Two of the most exciting sprinters in the world right now, Ryota Yamagata and Yoshihide Kiryu (above, left to right) have shown with their performances in the 100m this season that they have all the ingredients to go right to the top in a sport Jamaican and American athletes dominate.

by Matthew Hernon

While the Japanese pair may not be ready to challenge Usain Bolt on the podium just yet, there is a growing belief that one or possibly both of them could go under 10 seconds at this summer’s World Championships in Moscow, set to begin on August 10, and put in motion an even higher profile career that could peak at a potential Tokyo Olympic Games in 2020.

It would be particularly special if Kiryu, still in High School (he runs for Rakunan High School), could achieve that feat. He became the fastest 17-year-old on the planet early this year, running an astonishing 10.01 at the Oda Memorial meet: a time that made a certain Jamaican take note.

“They always say a great athlete comes along every decade … It’s great to see athletes stepping up from all over the world; it shows that anything is possible.”

“When I heard (about the time) I was slightly surprised,” said a smiling Bolt at the Cayman Invitational press conference. “They always say a great athlete comes along every decade … It’s great to see athletes stepping up from all over the world; it shows that anything is possible.”

All eyes were on Kiryu as he lined up for the Japan Championships in June, but it was Keio University student Yamagata who won the race, with a time of 10.11 seconds, 0.14 seconds ahead of Kiryu.

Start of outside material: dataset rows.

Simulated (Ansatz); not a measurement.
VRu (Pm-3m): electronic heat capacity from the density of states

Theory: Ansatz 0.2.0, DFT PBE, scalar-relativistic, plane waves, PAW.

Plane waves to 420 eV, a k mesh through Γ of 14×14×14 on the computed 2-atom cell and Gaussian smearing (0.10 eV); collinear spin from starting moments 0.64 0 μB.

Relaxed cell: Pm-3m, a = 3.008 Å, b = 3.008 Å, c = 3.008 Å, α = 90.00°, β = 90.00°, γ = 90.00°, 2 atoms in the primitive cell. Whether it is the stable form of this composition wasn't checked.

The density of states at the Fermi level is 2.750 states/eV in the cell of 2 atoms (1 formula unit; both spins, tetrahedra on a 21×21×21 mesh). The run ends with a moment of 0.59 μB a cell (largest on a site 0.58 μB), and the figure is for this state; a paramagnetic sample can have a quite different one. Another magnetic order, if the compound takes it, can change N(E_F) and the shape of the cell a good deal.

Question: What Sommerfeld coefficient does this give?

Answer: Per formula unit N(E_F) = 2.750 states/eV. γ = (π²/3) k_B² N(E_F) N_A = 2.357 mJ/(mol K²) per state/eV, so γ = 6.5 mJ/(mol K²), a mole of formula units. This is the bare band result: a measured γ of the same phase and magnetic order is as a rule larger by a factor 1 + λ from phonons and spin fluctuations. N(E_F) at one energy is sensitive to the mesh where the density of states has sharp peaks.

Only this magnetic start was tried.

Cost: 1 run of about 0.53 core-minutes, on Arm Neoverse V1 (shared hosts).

The 21-year-old reached the semi-finals of the 100m at the London Olympics; the question now is whether he can go that one stage further in the Worlds. Koji Ito, who currently holds the Japan national record with a time of 10.00 seconds, believes that Yamagata has what it takes to compete with the big boys in Moscow:

“I expect him to progress past the early rounds,” he told Weekender. “His goal is to reach the latter stages and that is certainly possible. I think he has the power to go under 10 seconds.”

According to Ito, Kiryu is also capable of breaking his record and the fact that he is participating in a major event at such a young age will no do doubt help his development.

“It has already been a hard year for Kiryu with so many races, but I think the World Championships will be a fantastic experience for him,” said Ito. “In the past we have had some domestic runners with great potential, but they struggled when asked to perform on an international stage. Now with so many World Junior meets youngsters like Kiryu have a better chance of making the step up.”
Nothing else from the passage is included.